That has always struck me as a sensible transportation plan for a family.
1. It's simpler than a normal hybrid ICE/EV in that a BEV/HEVV is all electric with two power sources (battery and hydrogen). If I'm right that a ICE/EV hybrid has extra potential for mechanical failure (either the ICE engine goes bad or the electric motor goes bad), having just one motor type in a hybrid ICE/EV simplifies things to have less that can go wrong.
2. Hydrogen refueling is practically non-existent. Battery charging seems more common and easier to find on trips, and is easy-breezy to charge at home (if you own your home). So if you can get most of your miles from the battery it's the easiest way to drive (even easier than an ICE car in that an ICE car requires me to stop every now and then to fill up even for local driving, while a BEV requires none of my personal time for local driving since I plug it in at home and ignore it while it charges).

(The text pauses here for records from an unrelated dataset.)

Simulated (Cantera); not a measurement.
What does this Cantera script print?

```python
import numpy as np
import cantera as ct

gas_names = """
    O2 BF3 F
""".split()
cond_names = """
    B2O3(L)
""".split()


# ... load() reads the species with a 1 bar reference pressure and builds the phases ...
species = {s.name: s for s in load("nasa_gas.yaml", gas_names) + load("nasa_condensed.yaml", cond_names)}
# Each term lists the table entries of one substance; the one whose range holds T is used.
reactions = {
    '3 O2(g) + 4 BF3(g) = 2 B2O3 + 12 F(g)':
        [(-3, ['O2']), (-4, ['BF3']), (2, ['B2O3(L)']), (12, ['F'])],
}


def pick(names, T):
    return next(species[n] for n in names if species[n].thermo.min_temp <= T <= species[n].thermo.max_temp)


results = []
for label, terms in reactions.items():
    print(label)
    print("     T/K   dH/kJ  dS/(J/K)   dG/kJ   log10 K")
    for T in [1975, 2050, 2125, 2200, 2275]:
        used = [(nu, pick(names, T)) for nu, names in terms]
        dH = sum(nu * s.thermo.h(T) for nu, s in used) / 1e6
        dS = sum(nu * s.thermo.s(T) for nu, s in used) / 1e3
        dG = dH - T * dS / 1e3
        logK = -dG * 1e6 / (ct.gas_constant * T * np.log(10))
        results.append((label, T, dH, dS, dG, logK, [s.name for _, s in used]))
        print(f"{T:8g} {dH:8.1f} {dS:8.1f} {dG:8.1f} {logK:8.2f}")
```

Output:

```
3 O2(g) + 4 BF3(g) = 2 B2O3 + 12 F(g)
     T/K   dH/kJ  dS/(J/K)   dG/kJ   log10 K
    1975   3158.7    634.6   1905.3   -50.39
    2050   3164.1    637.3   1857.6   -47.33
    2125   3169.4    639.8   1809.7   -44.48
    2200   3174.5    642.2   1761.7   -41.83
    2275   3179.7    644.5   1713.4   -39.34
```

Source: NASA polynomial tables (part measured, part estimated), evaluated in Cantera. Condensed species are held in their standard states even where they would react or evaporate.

3. Adding a hydrogen tank to a car with a fuel cell adds a lot more miles per weight than adding more battery. My EV gets 200 miles highway driving with the battery capacity it has (which is fine with my wife wanting to stop every 200 miles anyway LOL). A BEV designer using mine as a model would have to make the battery twice as heavy to get 400 miles with the highway speed I like drive. But a BEV/HEV hybrid could add those extra miles with relatively light hydrogen.
4. Hydrogen is more costly to produce than battery charging. It's more costly also than producing gasoline (thus it'd be an argument for driving an ICE instead of hydrogen car). That is, except for one very important thing to those of us who live in the south and own our own home. My solar system that does most of my EV charging for free (as well as powering my now all-electric home mostly free) could also run a hydrogen producing electrolyzer on days I have a fully charged EV and home batteries with no other place for my excess solar to be utilized. The efficiency of an electrolyzer is bad (at best 70% power retained after doing the round trip of using power to produce hydrogen, then later using the hydrogen to create power). So I'd produce hydrogen only when I've exceeded all else I can do with solar. But it could be stored up over time for the next long trip.